Creating Anime Characters with Generative Adversarial Networks

University of Toronto Machine Intelligence Team

9 min readOct 19, 2021

Written by Charles Yuan. A review of the paper titled “Towards the Automatic Anime Characters Creation with Generative Adversarial Networks”.

Introduction

Being an engineering student has its ups and downs. On the one hand, it brings prestige, a likelier chance at financial security, a chance to help the world, and sets you up for a fulfilling career in the future. In fact, many of the top executives at tech companies studied engineering: Lisa Su (electrical engineering), Tim Cook (industrial engineering), Sundar Pichai (metallurgical engineering), just to name a few [1]. Perhaps it’s because engineers are trained to be detail-oriented, analytical, and problem-solvers, or it may be pure coincidence. However, the amount of time you have to dedicate towards studying and classes leaves little time for other activities, the most important of which is watching anime. At the end of the day, is that not the true sacrifice?

If you are anything like me, you prefer displaying your favourite anime characters as profile pictures on every platform, whether it’s Discord, Instagram, Youtube, Twitch, or Zoom. But eventually, the rate at which you change profile pictures cannot keep up with your slow pace of digesting new anime. To put it simply, what happens if you run out of pictures of waifus? That is where the task of automatic anime character creation comes in, and if you’re at all familiar with the task of image generation, you’ll probably have heard of the term “GAN” before.

***Figures 1, 2, 3:*** *Some of my favourite anime profile pictures. From left to right,* *Suu Komura (The Isolator)*, *Kyouko Hori (Horimiya)*, *Yukino Yukinoshita (Oregairu)*.

Generative Adversarial Networks

A generative adversarial network, or GAN, is a deep generative model proposed by Ian Goodfellow back in 2014. Essentially, the original paper detailed training two neural networks in a zero-sum game, in which they both compete against one another to achieve better results [4]. One of the networks is the generator, which produces synthetic data (often images) based on the training samples that it sees, along with a noise source to ensure it does not directly copy the data distribution that it was trained on. The goal of the generator is to produce synthetic data that is convincing enough to deceive the discriminator into thinking it’s real. Subsequently, the other network is the discriminator, which essentially outputs a scalar probability indicating the likelihood that the image it sees is fake. For those that are familiar with basic deep learning models, the discriminator is essentially a classifier, but instead of being trained on the input data directly, it’s exposed to a combination of both the generated images and the originals. Simple enough, right? Now all we have to do is apply this type of model to the proper dataset, and we can start generating waifu pictures! Or is it that simple?

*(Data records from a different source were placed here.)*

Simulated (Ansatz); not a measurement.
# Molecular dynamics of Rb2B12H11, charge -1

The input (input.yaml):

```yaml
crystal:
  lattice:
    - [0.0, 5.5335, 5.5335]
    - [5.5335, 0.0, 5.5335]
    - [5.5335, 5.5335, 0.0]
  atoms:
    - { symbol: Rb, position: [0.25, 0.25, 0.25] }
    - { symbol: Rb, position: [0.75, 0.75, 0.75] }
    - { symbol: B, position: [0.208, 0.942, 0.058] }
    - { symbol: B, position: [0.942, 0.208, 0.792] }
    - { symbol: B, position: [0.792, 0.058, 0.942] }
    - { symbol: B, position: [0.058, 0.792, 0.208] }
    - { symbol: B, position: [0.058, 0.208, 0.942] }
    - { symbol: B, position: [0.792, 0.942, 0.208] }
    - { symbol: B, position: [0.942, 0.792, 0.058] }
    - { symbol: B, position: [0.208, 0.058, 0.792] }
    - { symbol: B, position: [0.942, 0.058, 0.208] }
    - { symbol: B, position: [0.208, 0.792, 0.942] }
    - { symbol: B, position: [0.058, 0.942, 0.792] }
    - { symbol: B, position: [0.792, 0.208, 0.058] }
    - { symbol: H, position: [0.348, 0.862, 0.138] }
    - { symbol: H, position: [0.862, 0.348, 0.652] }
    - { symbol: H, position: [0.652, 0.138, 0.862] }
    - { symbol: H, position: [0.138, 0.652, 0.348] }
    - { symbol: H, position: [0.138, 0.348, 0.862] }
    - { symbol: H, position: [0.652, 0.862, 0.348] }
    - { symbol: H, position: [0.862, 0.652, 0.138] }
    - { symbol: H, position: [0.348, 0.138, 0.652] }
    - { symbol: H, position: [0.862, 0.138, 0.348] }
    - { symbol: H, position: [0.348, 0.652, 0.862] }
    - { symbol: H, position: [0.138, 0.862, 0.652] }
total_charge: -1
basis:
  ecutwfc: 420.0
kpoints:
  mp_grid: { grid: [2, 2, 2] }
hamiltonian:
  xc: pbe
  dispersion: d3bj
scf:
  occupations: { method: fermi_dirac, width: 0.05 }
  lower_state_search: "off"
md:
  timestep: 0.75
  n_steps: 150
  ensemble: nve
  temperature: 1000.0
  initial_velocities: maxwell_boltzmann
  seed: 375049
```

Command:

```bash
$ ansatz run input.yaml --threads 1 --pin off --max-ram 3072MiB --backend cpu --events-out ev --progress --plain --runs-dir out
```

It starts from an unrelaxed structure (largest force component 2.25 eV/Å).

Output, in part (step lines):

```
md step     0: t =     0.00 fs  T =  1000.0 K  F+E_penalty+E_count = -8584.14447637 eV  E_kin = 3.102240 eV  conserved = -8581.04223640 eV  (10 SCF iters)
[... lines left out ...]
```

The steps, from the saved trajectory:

***Figure 4:*** *An outline of how the GAN is trained [5].*

Dataset

One of the main contributions the authors discussed was their creation of a new dataset consisting of high quality anime face images [2]. Now, whenever I need a new anime profile picture, I just use Pixiv. However, from personal experience, I can tell you that only around 5% of the illustrations on there can be considered professional quality, with the rest being questionable at best. This was one of the key points discussed by the authors, who noted that prior works utilized image boards such as Danbooru, Safebooru, and although it was not explicitly mentioned, Pixiv falls under this category, too. But there is simply too much variation in style, domain, and quality of the images to create a consistent, clean, high-quality dataset with.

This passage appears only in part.